Declaration of game, statement of me, this exhibition gathers, for the first time, Boris Jean and Jordane Saget. Two artistes who play with the lights of the city, to change our view on the character of it, and give it a more oniric dimension. To shake our utopia of the urban world, which is not, as Théodore Monod could say - unfeasible -but unachieved.

Boris Jean and Jordane Saget are visionaries, poets, who make, with their installations and their photos, of the town, fictional urbanism.

For the occasion, they also joined, to realize an installation, mixing their techniques, low-tech for one, pictorial for the other, while preserving the modesty of the used means to do so, that distinguishes them (the recycled materials, the chalk…).

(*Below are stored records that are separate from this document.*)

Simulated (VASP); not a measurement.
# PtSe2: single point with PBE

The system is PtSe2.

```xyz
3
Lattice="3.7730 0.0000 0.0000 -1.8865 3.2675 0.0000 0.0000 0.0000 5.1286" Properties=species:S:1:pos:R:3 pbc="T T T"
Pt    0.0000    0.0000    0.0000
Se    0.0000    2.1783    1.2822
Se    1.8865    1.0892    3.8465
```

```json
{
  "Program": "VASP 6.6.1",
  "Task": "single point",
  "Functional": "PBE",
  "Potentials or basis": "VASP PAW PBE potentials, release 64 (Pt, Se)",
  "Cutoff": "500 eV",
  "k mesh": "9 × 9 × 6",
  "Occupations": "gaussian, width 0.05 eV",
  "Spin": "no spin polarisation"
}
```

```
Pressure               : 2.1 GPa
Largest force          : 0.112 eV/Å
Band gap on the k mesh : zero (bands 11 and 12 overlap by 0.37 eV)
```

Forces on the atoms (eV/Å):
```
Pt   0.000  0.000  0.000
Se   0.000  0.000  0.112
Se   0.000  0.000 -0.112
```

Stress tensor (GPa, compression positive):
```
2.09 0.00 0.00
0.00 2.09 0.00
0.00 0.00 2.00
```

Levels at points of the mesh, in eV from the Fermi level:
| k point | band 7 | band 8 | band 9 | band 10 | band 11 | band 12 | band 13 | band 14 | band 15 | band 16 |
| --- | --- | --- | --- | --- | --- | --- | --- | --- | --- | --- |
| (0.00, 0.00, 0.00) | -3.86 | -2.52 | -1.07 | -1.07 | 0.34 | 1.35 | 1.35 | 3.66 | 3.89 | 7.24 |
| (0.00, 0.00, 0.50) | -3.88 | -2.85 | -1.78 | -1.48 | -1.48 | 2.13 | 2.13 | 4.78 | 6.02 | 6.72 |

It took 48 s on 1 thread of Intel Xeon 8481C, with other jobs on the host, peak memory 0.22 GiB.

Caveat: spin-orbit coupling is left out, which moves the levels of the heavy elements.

Stemming from the Beaux-Arts school of Tours and from the Conservatoire libre du cinéma français, Boris Jean became an art director and a director in the film industry (Les Épaves, Grand prix du festival d'Avoriaz),in advertising and live performance. Influenced by the Stanley Kubrick's cult movie, he leads since 2001 his own odyssey, by building « Little Big », a futuristic city realized in miniature with rubbish and simply recycled objects.He who learnt with Jean Giraud aka Mœbius, to raise eyes towards the sky, invites us to look at the city as if it was overflown by a plane we were in, perceiving its lights through the porthole, and looking close to discover the way he plays with the architecture of the masters of the reinforced concrete and the vacuity of the Haussmann order. And because it is also a game, the spectator is urged to click three times on his smartphone to obtain a night even more mysterious, even more poetic, even more fantastic, urban vision of the landscape.

Self-taught, Jordane Saget embellishes Paris with his arabesques, and has done so, for a little more than year. From his secret diary to the street, he draws with chalk, ephemeral art in the subway, (Concorde metro station was his first gallery), on pavements and on the famous Fürstenberg square (his biggest horizontal artwork), around the columns of Buren (his unfinished work), on carriage and building entrances. These arabesques, composed of three white lines, are much more than a simple ornament of the urban decor, they play with the architectural disorders and invite us to follow them until we get lost in our own imagination.

During Bizarro 2016 (multiple galleries itinerary and exhibition), organized by the Gallery Géraldine Banier, Jordane Saget decorated the mirrors of the Hotel, in Saint-Germain-des-Prés, a four hands art work with Jean-Charles de Castelbajac. He gives up on this occasion the pen name J3 and presents his first geometrical paintings.

His photos reveal a new stage of his work : a game with the lights of the city, the hollow of the shadows, the ghost tracks of buildings and urban furniture.